Régression Multiple

27/03/2024

Model Validation

Gaussian Model

Model:

\[ \mathbf{y} = \mathbf{X}\boldsymbol{\beta} + \boldsymbol{\epsilon} \]

$\mathbf{y}$ random vector of $n$ responses
$\mathbf{X}$ non random $n\times p$ matrix of predictors
$\boldsymbol{\epsilon}$ random vector of $n$ errors
$\boldsymbol{\beta}$ non random, unknown vector of $p$ coefficients

Assumptions:

(H1) $rg(\mathbf{X}) = p$
(H2) $\boldsymbol{\epsilon} \sim \mathcal{N}(\mathbf{0}, \sigma^2 \mathbf{I}_n)$

Advertising Data

Question:
Are the residuals independent, identically distributed, with the same variance $\sigma^2$ ?

Validation

Goal: Test hypothesis (H2): $\boldsymbol{\epsilon} \sim \mathcal{N}(\mathbf{0}, \sigma^2 \mathbf{I}_n)$.

Check residuals:
- Are there outliers ?
- Gaussian assumption ?
- Homoscedasticity ?
- Structure ?

Check fit:
- Leverage
- Cook distance

Studentized Residuals

Errors vs Residuals

From (H2), the errors are iid: \[ \epsilon_i \sim \mathcal{N}(0, \sigma^2 ) \]

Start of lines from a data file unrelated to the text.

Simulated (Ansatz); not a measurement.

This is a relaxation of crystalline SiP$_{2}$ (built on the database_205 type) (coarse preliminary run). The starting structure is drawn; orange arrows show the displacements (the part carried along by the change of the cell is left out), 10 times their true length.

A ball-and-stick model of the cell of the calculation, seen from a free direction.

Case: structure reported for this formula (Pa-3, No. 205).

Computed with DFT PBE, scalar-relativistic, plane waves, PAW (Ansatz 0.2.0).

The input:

The residuals have distribution: \[ \hat{\boldsymbol{\epsilon}} = \mathbf{y} - \hat{\mathbf{y}} = (\mathbf{I}_n - \mathbf{P}^{\mathbf{X}})\mathbf{y} \sim \mathcal{N}(\mathbf{0}, \sigma^2 (\mathbf{I}_n - \mathbf{P}^{\mathbf{X}})) \]

Writing: \[ \mathbf{H} = \mathbf{P}^{\mathbf{X}} = \mathbf{X}(\mathbf{X}^{T}\mathbf{X})^{-1}\mathbf{X}^{T} \]

The residuals have distribution: \[ \hat{\epsilon}_i \sim \mathcal{N}(0, \sigma^2 (1 - h_{ii})) \]

Errors vs Residuals

From (H2), the errors are iid: \[ \epsilon_i \sim \mathcal{N}(0, \sigma^2 ) \] But the residuals variance depends on $i$: \[ \hat{\epsilon}_i \sim \mathcal{N}(0, \sigma^2 (1 - h_{ii})). \]

“Studentization”: try to “uniformize” the residuals so that they are iid.

Normalisation

Normalized residuals: \[ \frac{\hat{\epsilon}_i}{\sqrt{\sigma^2 (1 - h_{ii})}} \sim \mathcal{N}(0, 1). \]

Normalized residuals are iid.

Problem: $\sigma^2$ is unknown $\to$ replace it by $\hat{\sigma}^2$.

Standardized residuals

What is the distribution of \[ t_i = \frac{\hat{\epsilon}_i}{\sqrt{\hat{\sigma}^2 (1 - h_{ii})}} \sim ~? \]

If $\hat{\sigma}^2 = \frac{1}{n - p} \| \hat{\epsilon} \|^2$ is the standard unbiaised variance estimate, the $t_i$ are not Student (!)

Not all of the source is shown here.